Back in the 90s the first networked games started with so-called ‘LAN parties’, where friends would gather in-person with their computers or consoles to create a local area network (LAN) to play games together, against each other.
For years, this was the only way to reduce the network ‘latency’ to levels which would be acceptable to play games against real people, in real-time. Eventually, when the games did go online when given the choice of a game server, players had to be mindful to choose a fast server that was very close to their location or their gameplay would be useless.
Of course, exact latency requirements depend on the type of game being played. Generally, it is more important to the user experience for so-called first-person avatar games (ex. FPS and racing games) as opposed to third-person avatar (ex. role-playing, sports) and omnipresent (ex. real-time strategy) games.
While there are other measures of performance that may aﬀect online gameplay, such as packet loss and available bandwidth, player performance was always typically dominated by network latency (also called ‘lag’ by some game players).”
When playing for money, despite latency making no change to the rules or operation of the game, in some cases it was quickly noted that a delay could affect the game in real, noticeable ways; potentially skewing the odds in favour of those with lower latency. A player who’s further away, for instance, may have a disadvantage in the game because their higher latency acts as a handicap.
So, how can we get around this?
For ‘action’ games programmers commonly use certain client-side methods within the software to help trick gamers into thinking latency is lower than it is. One of these tactics is called ‘dead reckoning.’ Put simply, dead reckoning means that moving objects in the client’s ﬁeld of view are tracked, and their new positions are guessed based on their speed, acceleration and location data derived from the last packet received from the server.

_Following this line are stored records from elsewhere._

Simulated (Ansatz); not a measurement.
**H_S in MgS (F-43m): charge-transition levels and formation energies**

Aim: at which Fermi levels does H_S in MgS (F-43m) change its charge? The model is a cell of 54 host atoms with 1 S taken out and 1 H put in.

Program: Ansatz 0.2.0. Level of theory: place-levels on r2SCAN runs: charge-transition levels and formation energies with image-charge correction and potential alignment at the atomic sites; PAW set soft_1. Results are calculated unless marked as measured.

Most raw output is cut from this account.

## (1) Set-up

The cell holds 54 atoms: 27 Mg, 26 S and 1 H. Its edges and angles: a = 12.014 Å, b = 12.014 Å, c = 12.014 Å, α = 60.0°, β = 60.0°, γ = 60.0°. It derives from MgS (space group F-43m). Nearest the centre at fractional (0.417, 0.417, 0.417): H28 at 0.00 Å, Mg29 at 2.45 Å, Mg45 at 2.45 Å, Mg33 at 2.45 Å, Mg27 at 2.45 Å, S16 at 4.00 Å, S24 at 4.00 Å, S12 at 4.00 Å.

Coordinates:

Another practice is client and server time-stamping, which creates a simulation of the state of the game world, allowing client latency to be factored into gameplay. For instance, if a player sees a target in their crosshairs and shoots, it will register as a hit even if the latency means the target has actually moved.
Back to the eGaming world and the big recent change in gaming culture has been the shift in the market towards handheld or mobile gaming. Being able to provide comparative experiences across different devices, with different operating systems and across disparate networks; this only heightens the importance of reducing and controlling latency.
In the licensed online gaming world across the numerous licensed jurisdictions there are varying stipulations as to where the gaming servers must reside. In many cases though, the stipulations are focussed around where the transactions, Random Number Generation (RNG) and any servers housing identifiable player data are located.
As this isn’t the whole platform, there are options, and many of the leading operators are not only tuning their software to handle latency changes, but are also now operating a ‘split-stack’ environment. They are satisfying their regulatory obligations in the licensed jurisdiction, but are also placing web services, gameplay and some key content delivery as close to their players as possible – often across a network of global data centres.
What’s more, this global data centre network can be linked with private, direct connectivity – with guaranteed service levels and away from threats of DDoS attacks. A net result of this approach is lowered latency to the major internet hub points from diverse gaming locations, and more importantly ensuring consistency in latency and packet delivery to users.
Many operators have recognised that in a heavily competitive environment being closer to your player’s desktop PC or mobile handset could give your software, or your game the edge over a competitor, it can also give benefits in terms of avoiding localised internet issues – the closer you are, the odds of an internet-related issue drop.
Advancements in Cloud technology are also making it so much easier to move application workloads – not only between servers, but across continents, in a matter of seconds. Scaling up and scaling down has never been as fast; and the opportunities Cloud services present for development and testing are only just being realised. Operators are already reducing test & development platform deployment time from months to minutes; it’s a very exciting time.
What is clear is that for many of today’s real-time mobile applications and games the ‘traditional’ single hosting location may not be maximising the potential of the operator (and their software). Gone are the days when it would have been cost prohibitive too, it’s becoming the new ‘norm’ and is guaranteed to move you closer to your players – in every sense.